ZK System Benchmarking

Jan 11th, 2023

Delendum Research

Delendum Research, Miden, Risc Zero

By Bobbin Threadbare, Dominik Schmid, Tim Carstens, Brian Retford, Daniel Lubarov, Andrei Nagornyi and Ventali Tan

Github repository: delendum-xyz/zk-benchmarking

Table of Content

Introduction
Principles
What are we testing?
Roadmap
Sample results
Call for collaboration

Introduction

The purpose of this benchmarking project is to produce a collection of standard benchmarks for comparing the performance of different zero-knowledge proof libraries, in an easy-to-read format, including graphs and tables. The first question we ask ourselves is - who is the target audience?

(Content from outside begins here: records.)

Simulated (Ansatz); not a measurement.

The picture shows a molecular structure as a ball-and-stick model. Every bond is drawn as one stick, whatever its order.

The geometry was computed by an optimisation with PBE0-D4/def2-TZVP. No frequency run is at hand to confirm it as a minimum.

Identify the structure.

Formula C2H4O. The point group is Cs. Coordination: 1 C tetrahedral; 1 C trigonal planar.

Is it a) developers, who are not necessarily familiar with the internals of ZK systems, but are looking to make an informed decision based on the tradeoffs involved with using a given proving system for a concrete, real-world use case, or b) individuals who understand the broad underlying primitives and are interested in the performance of key cryptographic building blocks?

Our goal is to cover both¹.

Principles

Relevant

Our benchmarks aim to measure the performance of realistic, relevant tasks and use cases. This allows third-party engineers to estimate how each proof system would perform in their application.

Neutral

We do not favor or disfavor any particular proof system. We seek to allow each proof system to show its best features in a variety of realistic test cases.

Idiomatic

We allow each proof system to interpret each benchmark in whatever way makes the most sense for that system. This allows each proof system to showcase their performance when being used idiomatically.

Reproducible

Our measurements are automated and reproducible.

What are we testing?

Performance

We measure proving time² in various standard hardware environments, thereby allowing each proof system to showcase its real-world behavior when running on commonly available systems.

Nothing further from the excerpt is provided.